Given integers $a$, $k$, and $n$, and given that $a(a+1)=n(2^k)$, how do I prove that (assuming $a$ is even), $2^k|a$?
I read this in a proof, and I can't figure out how to verify it myself.
Given integers $a$, $k$, and $n$, and given that $a(a+1)=n(2^k)$, how do I prove that (assuming $a$ is even), $2^k|a$?
I read this in a proof, and I can't figure out how to verify it myself.

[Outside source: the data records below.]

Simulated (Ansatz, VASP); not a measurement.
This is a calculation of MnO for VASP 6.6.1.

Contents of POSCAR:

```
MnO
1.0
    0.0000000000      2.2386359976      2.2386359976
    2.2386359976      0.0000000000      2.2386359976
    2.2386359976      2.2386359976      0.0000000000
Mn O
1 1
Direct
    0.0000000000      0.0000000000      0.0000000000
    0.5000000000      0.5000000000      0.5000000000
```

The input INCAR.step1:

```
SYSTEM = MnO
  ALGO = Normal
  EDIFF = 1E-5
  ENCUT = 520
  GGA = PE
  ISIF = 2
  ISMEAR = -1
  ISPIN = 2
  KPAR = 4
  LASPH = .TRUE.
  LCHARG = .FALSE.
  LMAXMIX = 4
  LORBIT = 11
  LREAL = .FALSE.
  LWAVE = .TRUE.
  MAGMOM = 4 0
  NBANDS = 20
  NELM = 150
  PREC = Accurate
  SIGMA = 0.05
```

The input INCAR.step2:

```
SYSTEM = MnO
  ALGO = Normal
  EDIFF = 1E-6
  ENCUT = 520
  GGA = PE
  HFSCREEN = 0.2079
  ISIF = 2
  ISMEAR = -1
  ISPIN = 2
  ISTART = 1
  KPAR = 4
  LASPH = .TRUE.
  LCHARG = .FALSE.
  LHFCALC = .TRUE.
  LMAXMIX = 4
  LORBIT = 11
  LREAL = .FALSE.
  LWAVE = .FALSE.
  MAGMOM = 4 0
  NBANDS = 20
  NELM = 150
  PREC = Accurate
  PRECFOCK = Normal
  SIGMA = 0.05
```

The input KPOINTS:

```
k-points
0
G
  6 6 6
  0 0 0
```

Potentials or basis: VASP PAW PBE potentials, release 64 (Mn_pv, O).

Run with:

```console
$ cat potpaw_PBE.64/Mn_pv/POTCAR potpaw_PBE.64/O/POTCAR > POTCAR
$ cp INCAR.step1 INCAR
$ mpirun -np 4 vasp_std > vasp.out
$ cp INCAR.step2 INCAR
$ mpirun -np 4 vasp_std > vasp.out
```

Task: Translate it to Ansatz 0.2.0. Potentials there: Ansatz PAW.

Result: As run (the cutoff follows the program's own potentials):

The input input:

Let $a=2^x*b$ with $b$ odd and $x \ge 1$, and let $y = x - k$. Now the equation can be written as $n = 2^y*b*(a+1)$. Because both $b$ and $a+1$ are odd and $n$ is an integer, $y \ge 0$. But then $a = 2^x*b = 2^k*2^y*b$ and therefore $2^k \vert a$.
Hint $\: \ $ If $\rm\:\ \color{#C00}{c\ |\ a}\ \:$ then $\rm\:\ \color{#0A0}{c\ |\ b\ (a\!+\!1)}\ \,\Rightarrow\,\ c\ |\ b, \ $ by $\rm\: \ \dfrac{b}c\, =\, \color{#0A0}{\dfrac{b\ (a\!+\!1)}c} -\ b\ \color{#C00}{\dfrac{a}c}\, \in\, \color{#0a0}{\Bbb Z}\! -\! b\,\color{#c00}{\Bbb Z}\,\subset\, \Bbb Z$
Hence, by induction, $\rm\ \ c^k\ |\ b\ (a\!+\!1)\ \Rightarrow\ c^k\ |\ b.\ $ OP is special case $\rm\ c = 2,\ \: b = a$
Remark $ $ More generally: $\rm\ c^k\ |\ b\ d\ \, \Rightarrow \ c^k\ |\ b\ \:$ if $\rm\:\ gcd(c,d) = 1\ \ $ by Euclid's Lemma.
If $a$ is even, then $a+1$ is odd which is not divisible by $2$. Therefore, if $a(a+1)=n(2^k)$, i.e. if $a(a+1)$ is divisible by $2^k$, we must have $a$ us divisible by $2^k$, since $a+1$ is not divisible by $2$.
For example, take $a=24$, then $a+1=25$ and $a(a+1)=75(2^3)$. Since $a+1=25$ is odd, it is not divisible by $2$. Therefore, $2^3$ must divide $a=24$.
Consider the prime factorization of $a + 1$. Since $a$ is even, $a + 1$ is not. Now consider the prime factorization of $a(a + 1)$: $2^k$ must appear somewhere, and no 2 is contributed by the factorization of $a + 1$, so that $2^k$ must appear in the prime factorization of $a$.